Sometimes we opt for the excuse that our son or daughter doesn't like sport, isn't athletically inclined or may get hurt in the process. Of course precautions have to be taken in anything you do, but isn't life about coping with adversity and overcoming setbacks along the way?

As for not liking sport or having two left feet, I have been privileged to see the value of encouragement and opportunity to play sport.

There were at least two occasions last year – the Indian Premier League final involving Sunil Narine's Kolkata Knight Riders and Dwayne Bravo's Chennai Super Kings and the World T20 final matching the West Indies against hosts Sri Lanka – when some parents and even some officials were less than keen on attending sessions of our community coaching academy at the Aranjuez Savannah on those Sunday mornings.

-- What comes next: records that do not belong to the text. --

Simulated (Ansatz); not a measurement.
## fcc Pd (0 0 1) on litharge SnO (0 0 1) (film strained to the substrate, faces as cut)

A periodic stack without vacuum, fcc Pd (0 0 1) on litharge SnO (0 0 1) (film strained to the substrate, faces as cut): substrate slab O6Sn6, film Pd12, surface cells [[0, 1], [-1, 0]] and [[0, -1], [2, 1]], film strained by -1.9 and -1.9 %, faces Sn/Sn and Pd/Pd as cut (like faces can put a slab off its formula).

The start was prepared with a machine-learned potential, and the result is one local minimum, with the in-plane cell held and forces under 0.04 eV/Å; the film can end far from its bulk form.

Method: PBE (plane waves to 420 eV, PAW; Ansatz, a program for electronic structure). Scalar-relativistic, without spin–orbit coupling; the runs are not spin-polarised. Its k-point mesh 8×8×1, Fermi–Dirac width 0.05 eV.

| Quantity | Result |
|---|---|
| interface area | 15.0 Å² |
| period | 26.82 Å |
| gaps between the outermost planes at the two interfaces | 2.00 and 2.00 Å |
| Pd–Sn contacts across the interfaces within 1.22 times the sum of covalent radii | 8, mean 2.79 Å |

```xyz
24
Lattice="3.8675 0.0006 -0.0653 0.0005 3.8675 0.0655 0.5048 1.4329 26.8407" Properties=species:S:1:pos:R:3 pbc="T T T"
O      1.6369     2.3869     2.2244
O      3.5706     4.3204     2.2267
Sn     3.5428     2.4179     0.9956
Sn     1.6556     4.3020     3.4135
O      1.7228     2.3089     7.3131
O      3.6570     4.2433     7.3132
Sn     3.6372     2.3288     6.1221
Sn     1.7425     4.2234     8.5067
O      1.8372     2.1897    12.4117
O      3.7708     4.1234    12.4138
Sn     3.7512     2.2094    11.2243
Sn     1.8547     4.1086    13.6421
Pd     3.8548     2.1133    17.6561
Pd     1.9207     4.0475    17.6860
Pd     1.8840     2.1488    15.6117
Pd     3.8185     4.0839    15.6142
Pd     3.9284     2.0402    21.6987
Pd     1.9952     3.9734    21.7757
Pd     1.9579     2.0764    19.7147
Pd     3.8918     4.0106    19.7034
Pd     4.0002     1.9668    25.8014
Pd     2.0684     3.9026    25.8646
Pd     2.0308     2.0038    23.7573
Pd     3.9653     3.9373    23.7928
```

Yet the children came out in their numbers, eager and enthusiastic as ever and completely oblivious to the concerns of adults who wanted to go home and watch cricket on TV.

As Romany elaborated when I interviewed him on Sporting Edition on TV 6 last Friday, we should be making every effort to give our children the chance to enjoy themselves – because that's what it's supposed to be, enjoyment – by being involved in sporting or recreational activity of some kind.

If so many children in this country are no longer interested in playing sport, the blame lies with us, not them.